HGTEncoder

class graphstorm.model.HGTEncoder(g, hid_dim, out_dim, num_hidden_layers, num_heads, edge_feat_name=None, edge_feat_mp_op='concat', dropout=0.2, norm='layer', num_ffn_layers_in_gnn=0)

Bases: GraphConvEncoder, GSgnnGNNEncoderInterface

Heterogenous Graph Transformer (HGT) encoder.

The HGTEncoder employs several HGTLayer as its encoding mechanism. The HGTEncoder should be designated as the model’s encoder within Graphstorm.

Changed in version 0.4.1: Add two new arguments edge_feat_name and edge_feat_mp_op in v0.4.1 to support edge features in HGT encoder.

Parameters

g: DistGraph

The input distributed graph.

hid_dim: int

Hidden dimension size.

out_dim: int

Output dimension size.

num_hidden_layers: int

Number of hidden layers. Total GNN layers is equal to num_hidden_layers + 1.

num_heads: int

Number of attention heads.

edge_feat_name: dict of list of str

User provided edge feature names in the format of {etype1:[feat1, feat2, …], etype2:[…], …}, or None if not provided.

edge_feat_mp_op: str

The opration method to combine source node embeddings with edge embeddings in message passing. Options include concat, add, sub, mul, and div. concat operation will concatenate the source node features with edge features; add operation will add the source node features with edge features together; sub operation will subtract the source node features by edge features; mul operation will multiply the source node features with edge features; and div operation will divide the source node features by edge features.

dropout: float

Dropout rate. Default: 0.2.

norm: str

Normalization methods. Options:batch, layer, and None. Default: layer.
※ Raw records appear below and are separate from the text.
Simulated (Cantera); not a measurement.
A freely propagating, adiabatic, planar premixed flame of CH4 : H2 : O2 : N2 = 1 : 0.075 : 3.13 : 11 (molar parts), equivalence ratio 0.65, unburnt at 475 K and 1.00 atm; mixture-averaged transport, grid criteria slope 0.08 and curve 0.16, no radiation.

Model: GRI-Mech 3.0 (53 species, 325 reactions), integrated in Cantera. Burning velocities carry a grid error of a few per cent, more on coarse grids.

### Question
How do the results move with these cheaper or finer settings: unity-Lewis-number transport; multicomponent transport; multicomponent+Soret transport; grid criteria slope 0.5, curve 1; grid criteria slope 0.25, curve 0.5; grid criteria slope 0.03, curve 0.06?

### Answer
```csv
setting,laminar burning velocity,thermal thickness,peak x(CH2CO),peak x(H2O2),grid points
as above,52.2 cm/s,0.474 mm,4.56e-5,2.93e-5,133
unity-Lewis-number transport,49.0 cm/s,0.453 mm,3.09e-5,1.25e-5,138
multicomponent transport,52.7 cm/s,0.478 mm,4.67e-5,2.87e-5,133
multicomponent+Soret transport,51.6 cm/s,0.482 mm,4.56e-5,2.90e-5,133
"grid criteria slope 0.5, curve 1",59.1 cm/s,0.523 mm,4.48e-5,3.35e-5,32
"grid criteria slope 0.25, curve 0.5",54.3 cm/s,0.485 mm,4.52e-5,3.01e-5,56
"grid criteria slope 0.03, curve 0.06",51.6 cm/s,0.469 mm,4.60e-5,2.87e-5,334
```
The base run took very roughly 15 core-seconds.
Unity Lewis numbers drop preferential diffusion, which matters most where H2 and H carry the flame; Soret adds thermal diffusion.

num_ffn_layers_in_gnn: int

Number of fnn layers between GNN layers. Default: 0.

Examples:

# Build model and do full-graph inference on HGTEncoder
from graphstorm import get_node_feat_size
from graphstorm.model import HGTEncoder
from graphstorm.model import MLPEdgeDecoder
from graphstorm.model import GSgnnEdgeModel, GSNodeEncoderInputLayer
from graphstorm.dataloading import GSgnnData
from graphstorm.model import do_full_graph_inference

np_data = GSgnnData(...)

model = GSgnnEdgeModel(alpha_l2norm=0)
feat_size = get_node_feat_size(np_data.g, "feat")
encoder = GSNodeEncoderInputLayer(g, feat_size, 4,
                                  dropout=0,
                                  use_node_embeddings=True)
model.set_node_input_encoder(encoder)

gnn_encoder = HGTEncoder(g,
                         hid_dim=4,
                         out_dim=4,
                         num_hidden_layers=1,
                         num_heads=2,
                         dropout=0.0,
                         norm="layer",
                         num_ffn_layers_in_gnn=0)
model.set_gnn_encoder(gnn_encoder)
model.set_decoder(MLPEdgeDecoder(model.gnn_encoder.out_dims,
                                 3, multilabel=False, target_etype=("n0", "r1", "n1"),
                                 num_ffn_layers=num_ffn_layers))

h = do_full_graph_inference(model, np_data)
is_support_edge_feat()

Overwrite GraphConvEncoder class’ method, indicating HGTEncoder supports edge features.

forward(blocks, n_h, e_hs=None)

HGT encoder forward computation.

Changed in version 0.4.1: Change inputs into blocks, n_h and e_hs in v0.4.1 to support edge feature in HGT encoder.

Parameters

blocks: list of DGL MFGs

Sampled subgraph in the list of DGL message flow graphs (MFGs) format. More detailed information about DGL MFG can be found in DGL Neighbor Sampling Overview.

n_h: dict of Tensor

Input node features for each node type in the format of {ntype: tensor}.

e_hs: list of dict of Tensor

Input edge features for each edge type in the format of [{etype1: tensor, etype2: tensor, …}, …], or [{}, {}. …] for zero number of edges in input blocks. The length of e_hs should be equal to the number of gnn layers. Default is None.

Returns

h: dict of Tensor

New node embeddings for each node type in the format of {ntype: tensor}.